Beijing International Convention Center - Room 305C
Experimental detector systems

The tracking system at LHCb in run-2: hardware alignment systems, online calibration, radiation tolerance and 4D tracking with timing

Speakers

  • Dr. Artur UKLEJA

Primary authors

Co-authors

Content

The LHCb experiment is designed to study B and D decays at the LHC, and as such is constructed as a forward spectrometer. The large particle density in the forward region poses extreme challenges to the subdetectors, in terms of hit occupancies and radiation tolerance. Two methods and their results will be presented that show no radiation damage of the gaseous straw tube detector after having received a dose of about 0.2 C/cm2 in the hottest area.

The precision measurements at LHCb require accurate alignment of their elements. In run-2 of the LHC the full potential of the state-of-the-art alignment system "RASNIK" is being exploited. Relative movements down to 1 um are being monitored and will be shown for the first time at this conference. High accuracy of the RASNIK data allow to track deformations connected with changing magnetic field configurations, operational interventions and environmental conditions. The RASNIK system also provides crucial input to the software alignment by constraining the so-called "weak-modes", like movements in the longitudinal direction z.

The Outer Tracker subdetector is a gaseous straw tube tracker that measures the drift time with a resolution of 2.4 ns. This accuracy implies an improvement of 20% with respect to the run-1 performance, thanks to a new strategy used for the drift time calibration including real-time calibration during data taking deployed in run-2.

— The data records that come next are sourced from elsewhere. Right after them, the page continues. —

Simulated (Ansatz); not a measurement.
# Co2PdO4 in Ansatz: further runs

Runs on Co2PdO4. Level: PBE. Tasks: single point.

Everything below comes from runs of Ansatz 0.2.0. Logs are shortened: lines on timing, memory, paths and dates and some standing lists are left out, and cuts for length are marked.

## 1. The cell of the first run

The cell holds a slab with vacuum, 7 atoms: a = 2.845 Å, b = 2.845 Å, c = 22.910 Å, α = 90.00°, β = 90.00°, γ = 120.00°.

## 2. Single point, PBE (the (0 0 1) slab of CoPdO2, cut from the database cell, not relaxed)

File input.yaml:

Interestingly, recent studies show that this superb timing resolution can be combined to measure the time-of-flight of single particles with an accuracy of 0.55 ns. We will show that low momentum protons can be cleanly distinguished from pions. In addition, these pilot studies show the potential of distinguishing primary vertices which occur at different times, which will be crucial for LHCb when operating in the high-luminosity regime as is being proposed after the phase-II upgrade. The possibility is being investigated to use the vertex timing for the measurement of the longitudinal distribution of the unintentional beam population in the nominally empty slots, which requires a timing precision better than about 2.5 ns.

Summary

State-of-the art hardware alignment systems are being deployed in run-2 of the LHC, to a precision of 1 um lateral displacement. In addition, very accurate drift time measurements have been achieved with the LHCb straw tube detector, leading to time-of-flight measurements of protons with a precision of about 500 ps. This
has been made possible thanks to the recent implementation of real time calibration during data taking.
The application of timing information show the use of 4D tracking for future upgrades of LHCb.